Momentum decay
The momentum decay we are currently witnessing can be interpreted both ways. The bulls will tell you that the market is taking a much needed rest as things set up for another strong run, while the bears will say that the lack of volume and sideways action is evidence that the buyers are tired and there is little cash left to send prices higher.
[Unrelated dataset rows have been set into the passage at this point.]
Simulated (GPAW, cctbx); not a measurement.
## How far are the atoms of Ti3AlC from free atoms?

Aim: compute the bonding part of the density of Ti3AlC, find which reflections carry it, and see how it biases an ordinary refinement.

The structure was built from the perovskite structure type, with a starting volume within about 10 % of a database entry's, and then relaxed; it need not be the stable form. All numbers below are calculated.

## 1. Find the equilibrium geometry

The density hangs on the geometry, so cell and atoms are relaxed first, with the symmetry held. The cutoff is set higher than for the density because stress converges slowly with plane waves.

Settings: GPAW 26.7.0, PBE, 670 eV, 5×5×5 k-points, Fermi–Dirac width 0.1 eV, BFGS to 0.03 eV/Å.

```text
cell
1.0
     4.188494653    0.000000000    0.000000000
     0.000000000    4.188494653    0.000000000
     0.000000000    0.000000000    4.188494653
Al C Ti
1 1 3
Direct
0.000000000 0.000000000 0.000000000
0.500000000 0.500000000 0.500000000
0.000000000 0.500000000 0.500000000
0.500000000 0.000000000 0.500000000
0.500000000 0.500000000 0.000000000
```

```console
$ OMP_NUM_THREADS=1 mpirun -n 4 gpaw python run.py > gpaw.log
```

How long will the correction last and how severe it will be is the question.It can be for few months followed by rally in later half of 2007. Stocks react to one earning season and next season just stall or pullback followed by next earning season leading to rallies on surprises. You will often notice trend persist for long time and they normally end with a bang. As against that this rally is completely driven by skepticism. Do you remember the commentators and newspapers making the argument that Dow Jones is just 30 stocks when it made a high. Number of contrary indicators are indicating extremes, but the question is, is it "the top" or just a normal corection.
Since 2002 the top callers have been busy at work, the one constant is every week they say this is "the top", the arguments and the support for their thesis only changes. I remember in 2003 there were lot of folks (the same folks who are respected by media and clueless investors) arguing that it is just counter trend rally,look at Japan, same thing will happen again. Then in beginning of 2004 there was great chorus to say this is the end of America. In 2005 it was all about jobless growth not sustainable. In 2006 beginning it was about inflation and housing. Now in 2007 it will be about deflation! For last 4-5 years there has been a bubble in predicting recession.
The only constant during that period has been earning growths. Talk to any mutual fund manager, what do they care about, earning and growth. All this is background noise, it does not make money for the people who are making it and also those who follow it. The bears are never wrong only the markets are wrong. Some are wrong for entire 4-5 years of the move and the WSJ, Barron's and the CNBS's of the world continue to lionise them.
Regardless of your view of the market, keep in mind that trends have the tendency to be very persistent, and by most measures the current trend is up. There are plenty of fools who have not fully participated in this market and are sitting on the sideline in cash.With year end coming and for many career being at stake any buying here will be chased by most of them. It is easy to hatch a bullish conspiracy at this stage and pick the pockets of shorts. The dip buyers will not give up easily. When repeated attempt like that fail, the market will turn down.
This market has proven time and time again since 2002 bottom that, it will severely punish those who have bearish biases and very little clue about speculation. Every time they start calling the top and broadcast their bearish position and try and press their luck to the downside the market punishes them severely. The bulls have been right about this market since 2003 with orderly corrections followed by rallies, followed by correction, and so on. So be flexible in your hypothesis.
It is Thursday today, so keep your eyes open as to who amongst the prominent blogger will be the first to call for Monday plunge. If you keep doing it for 52 week, you will be right some Monday. Plus popularity in blogosphere is directly proportional to how bearish you are or how much you are under performing relative to S&P till date. Hundred years of market history and statistical evidence shows bullish bias is the right bias. Do you want to make money or do you want to fool around, it is your choice.
IDEAS
6 comments:
Cramer says buy Heelys IPO today in low $20's I knew you would want to know this. LOL
when does a breakout become a failed breakout? what's the criteria - if you have any...
Heely is a fad, but stocks might pop.
Breakout becomes failed breakout in my book if it does not follow through within five days unless it is 15% plus kind of breakout. I also do not like stocks retracing more than a dollar for below 20 stocks and more than 2 for 20 plus from breakout. But this is more specific to my selected stocks.
I use both dollar and time stops. The time stop takes care of much of the problem, if a position
does not move in my favor within 5 days (unless it is earning play
with significant gap up of 15% plus),I am out. If it hits dollar stop before that, then anyway I am out. The good breakout (where there is a catalyst) just start moving immediately post breakout. Look at GS at 159 or LVS at around 75 or GROW at 35.
If there is residual demand or supply , then these things happen, plus they happen at certain momentum stages in stocks or markets price or earning cycle. Such stocks offer no chance of pullback entry.
These things also happen on shorts, but those kind of signals on short side are rare.
thanks for the detail
Failed breakouts on both bullish and bearish side make good contra entries.